On Hyatt’s fourth quarter and full-year 2024 earnings call, he pointed to the attractiveness of all-inclusives, citing their predictability and durability, as well as the segment's higher margins and yields.

“There has been, and there continues to be, an increasingly elevated level of inbound interest from institutional capital into the market, so we feel like we are at [an] inflection point,” Hoplamazian said.

“We're optimistic that we'll see more and more investment in these kinds of assets going forward because they're so attractive,” he continued.

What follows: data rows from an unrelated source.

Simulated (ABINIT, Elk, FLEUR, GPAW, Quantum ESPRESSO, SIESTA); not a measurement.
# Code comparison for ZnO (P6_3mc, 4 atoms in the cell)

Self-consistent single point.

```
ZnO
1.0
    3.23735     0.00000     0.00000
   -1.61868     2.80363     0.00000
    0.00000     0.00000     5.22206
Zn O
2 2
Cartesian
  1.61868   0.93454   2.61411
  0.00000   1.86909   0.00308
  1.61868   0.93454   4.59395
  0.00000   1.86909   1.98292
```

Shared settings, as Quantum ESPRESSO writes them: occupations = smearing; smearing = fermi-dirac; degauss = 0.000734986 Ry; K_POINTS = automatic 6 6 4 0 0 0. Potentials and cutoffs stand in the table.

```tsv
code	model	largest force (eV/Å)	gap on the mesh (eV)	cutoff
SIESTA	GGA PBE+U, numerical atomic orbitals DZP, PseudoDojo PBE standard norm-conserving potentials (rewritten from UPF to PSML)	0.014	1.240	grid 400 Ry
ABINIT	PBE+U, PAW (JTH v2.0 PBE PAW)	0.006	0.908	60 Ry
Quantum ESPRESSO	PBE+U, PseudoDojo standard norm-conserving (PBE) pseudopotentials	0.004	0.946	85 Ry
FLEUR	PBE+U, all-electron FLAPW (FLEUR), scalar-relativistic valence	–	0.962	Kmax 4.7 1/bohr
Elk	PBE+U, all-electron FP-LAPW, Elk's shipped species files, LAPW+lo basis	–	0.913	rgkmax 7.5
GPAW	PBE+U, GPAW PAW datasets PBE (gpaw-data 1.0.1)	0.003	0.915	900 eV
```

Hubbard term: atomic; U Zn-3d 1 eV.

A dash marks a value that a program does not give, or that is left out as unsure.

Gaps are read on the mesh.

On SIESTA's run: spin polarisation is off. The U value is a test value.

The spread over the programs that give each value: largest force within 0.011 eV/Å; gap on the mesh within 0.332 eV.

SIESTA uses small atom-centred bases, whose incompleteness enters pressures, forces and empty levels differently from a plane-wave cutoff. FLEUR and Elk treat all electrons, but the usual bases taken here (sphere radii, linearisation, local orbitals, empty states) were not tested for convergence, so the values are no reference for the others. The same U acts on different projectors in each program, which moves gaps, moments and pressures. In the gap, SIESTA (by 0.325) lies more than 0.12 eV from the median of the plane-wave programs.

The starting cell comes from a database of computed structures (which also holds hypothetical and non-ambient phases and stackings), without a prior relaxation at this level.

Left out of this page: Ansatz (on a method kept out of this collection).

The Playa acquisition, valued at $2.6 billion, is the third time Hyatt has expanded its all-inclusive resorts portfolio in four years. The company purchased Apple Leisure Group for $2.7 billion in 2021, and in October struck a 50/50 joint venture with Grupo Piñero to bring the 23 Bahia Principe Brand's properties into its Inclusive Collection.

Hyatt plans to sell off Playa's owned real estate, to result in $2 billion in asset sales by the end of 2027.

Other acquisitions, unit growth

Last quarter, Hyatt closed its acquisition of Standard International and finalized its joint venture with Grupo Piñero — both deals contributed to expanding the brand’s luxury, resort and lifestyle offerings.

“Our pipeline expanded to approximately 138,000 rooms in the quarter, the new record for Hyatt, and represents 9% growth when compared to the fourth quarter of 2023,” Hoplamazian said.

He added this figure does not reflect the addition of 7,100 rooms acquired when the company signed a licensing agreement with The Venetian Resort Las Vegas in January.

Hyatt achieved 7.8% net rooms growth in 2024 and Hoplamazian pointed to notable fourth quarter openings — including Park Hyatt London River Thames, Thompson Palm Springs and Grand Hyatt Deer Valley — that contributed to Hyatt’s room growth.

With all the recent M&A activity, Hoplamazian was asked if this pace of acquisitions would continue.

“Things will definitely calm down,” he said. “This was a somewhat unique opportunity with respect to Playa, and otherwise we feel really good about the brand portfolio that we currently have and we are focusing our attention on optimization.”

Luxury, lifestyle growth

Hoplamazian said the company’s strongest segment for revenue per available room growth was luxury.

“Our growth in luxury and lifestyle will continue to be very intentional, ensuring we protect the ethos of each brand and to not just grow for the sake of growth,” Hoplamazian said.

In the fourth quarter, Hyatt saw a RevPAR increase of 5%, led by business and leisure transient travel.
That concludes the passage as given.